1. 33
  1.  

  2. 7

    After years of resolving hostnames with gethostbyname(3), it turns out I actually have to call res_init(3) first in order for it to work properly?

    Since when is that a thing?

    1. 13

      I’m wondering the same. Given the number of other applications mentioned with the same kind of issue (at least Pidgin/GAIM and Thunderbird mentioned explicitly in the article) it seems like quite a lot of programmers also don’t know that this is a thing.

      Notably:

      • Beej’s Guide to Network Programming doesn’t mention res_init or resolver. So if, like many people (hi) you picked up Berkeley Sockets by reading Beej… you quite plausibly won’t have heard of these functions.
      • The man pages for gethostbyname, getaddrinfo and so on on at least Linux, FreeBSD, MirBSD, OpenBSD and OS X all mention resolver(3) only in the “See also:” section, amidst a sea of other barely related junk. There is no other indication given that it might be worth looking at.
      • None of the man pages on any of the OSes have anything anywhere in the prose that hints that you might want to sometimes explicitly initialise the resolver(3).
      • None of the example code in any if the documentation hints anywhere at a possibility that one might be expected to initialise resolver(3).
      • I guess this is rather hard to notice by normal testing; who tests network-using programs by starting them while the network is not configured yet?
      • edit: The various OSes man pages for resolver(3) do not mention that it has an effect on the behaviour of getaddrinfo() and friends. You might be able to infer that it will, but there’s nothing saying so explicitly.
      • edit: The API in resolver(3) is very low level, rather discouraging anyone from actually reading it.
      • edit: The glibc man page for resolver(3) even documents res_init() as a deprecated function that you should not call.
      • edit: This is documentation that actively discourages reading any further. I mean that seriously; look at this for a first paragraph (on Linux):

      Note: This page is incomplete (various resolver functions provided by glibc are not described) and likely out of date.

      So overall, this seems like a mild but widespread annoyance that will probably continue appearing in applications for the foreseeable future and users just respond by restarting their apps sometimes.

      edit: Nice one, Ulrich. Yeah that’s an awesome response. Obviously that bug isn’t a problem at all because of the existence of an undocumented workaround.

      1. 7

        Ah yes, the belief that tribal knowledge is sufficient. “The solution exists somewhere, and I know of N people who know this, therefore it is your fault you don’t know it, and we do not need to change anything.” Tribal knowledge is evil. Document everything. Especially when someone comes to you and says “I have this issue right now, there’s no documentation even acknowledging the issue, please help.”

        1. 3

          This is especially true for those N people, because now they will be pestered every time someone has an issue like this or any other unrelated issue that might be solved by tribal knowledge. Documenting common issues makes life easier for everyone.

        2. 5

          Nice one, Ulrich. Yeah that’s an awesome response. Obviously that bug isn’t a problem at all because of the existence of an undocumented workaround.

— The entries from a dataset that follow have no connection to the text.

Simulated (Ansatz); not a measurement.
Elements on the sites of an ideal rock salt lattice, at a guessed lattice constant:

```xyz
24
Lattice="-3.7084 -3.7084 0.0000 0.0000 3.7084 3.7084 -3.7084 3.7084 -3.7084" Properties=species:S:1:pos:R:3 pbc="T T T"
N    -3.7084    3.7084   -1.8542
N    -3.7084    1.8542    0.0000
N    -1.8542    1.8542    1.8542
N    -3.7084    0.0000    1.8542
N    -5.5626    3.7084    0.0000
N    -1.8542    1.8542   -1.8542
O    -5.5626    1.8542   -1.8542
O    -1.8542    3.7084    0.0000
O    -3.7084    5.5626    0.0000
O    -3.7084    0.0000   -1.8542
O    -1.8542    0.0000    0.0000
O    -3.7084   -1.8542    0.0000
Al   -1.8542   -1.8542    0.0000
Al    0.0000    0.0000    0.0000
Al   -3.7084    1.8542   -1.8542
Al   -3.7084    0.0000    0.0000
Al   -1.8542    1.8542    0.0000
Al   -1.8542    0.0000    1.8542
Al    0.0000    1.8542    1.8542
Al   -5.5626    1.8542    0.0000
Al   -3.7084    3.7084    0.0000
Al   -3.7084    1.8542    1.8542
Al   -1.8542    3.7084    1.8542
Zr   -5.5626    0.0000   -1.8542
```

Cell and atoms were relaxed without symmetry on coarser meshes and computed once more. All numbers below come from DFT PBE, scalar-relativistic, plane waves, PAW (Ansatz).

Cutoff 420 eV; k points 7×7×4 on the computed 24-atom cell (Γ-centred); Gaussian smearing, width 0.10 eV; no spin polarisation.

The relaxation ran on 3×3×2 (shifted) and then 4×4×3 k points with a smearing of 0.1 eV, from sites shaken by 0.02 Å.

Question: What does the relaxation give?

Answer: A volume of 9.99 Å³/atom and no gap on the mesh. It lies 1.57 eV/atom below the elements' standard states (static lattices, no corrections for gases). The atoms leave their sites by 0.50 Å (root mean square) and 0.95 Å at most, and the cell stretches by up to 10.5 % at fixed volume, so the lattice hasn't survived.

          There seems to be more traction for fixing this over here.

          1. 3

            Following links from the bug you linked, it seems that Debian patches glibc to automatically deal with this stuff, so it’s not a problem on Debian-based distros.

          2. 8

            Usually no. The fact that getaddrinfo bubbles down into res_init is mostly an implementation detail (artifact). Code that talks directly to res usually ends up being more brittle, in much the same way that “I know sizeof(int) == sizeof(long)” code is brittle. Of course, sometimes there are quirks.

            To wind back the clock a bit, mostly this is the result of certain assumptions, like the fact that the upstream resolver is fixed. resolv.conf was a static file. Then along comes dhcp and wifi and so forth. Ideally the system would just adapt but the problem is people already wrote existing code that fiddled with res_init and res directly. So instead of a clean break, the new dynamic system rewrites resolv.conf from time to time so that legacy code can read it.

            1. 6

              Neat! This is a great example of how a “dumb” legacy behavior grew out of requirements, and only seems dumb if you don’t know all the context.

            2. 2

              It’s not just you. I’ve been writing socket code since the last millennium and this… is not a thing. The custom logic should probably be in gethostbyname with other os-specific logic, but the glibc maintainer is a notoriously bad actor.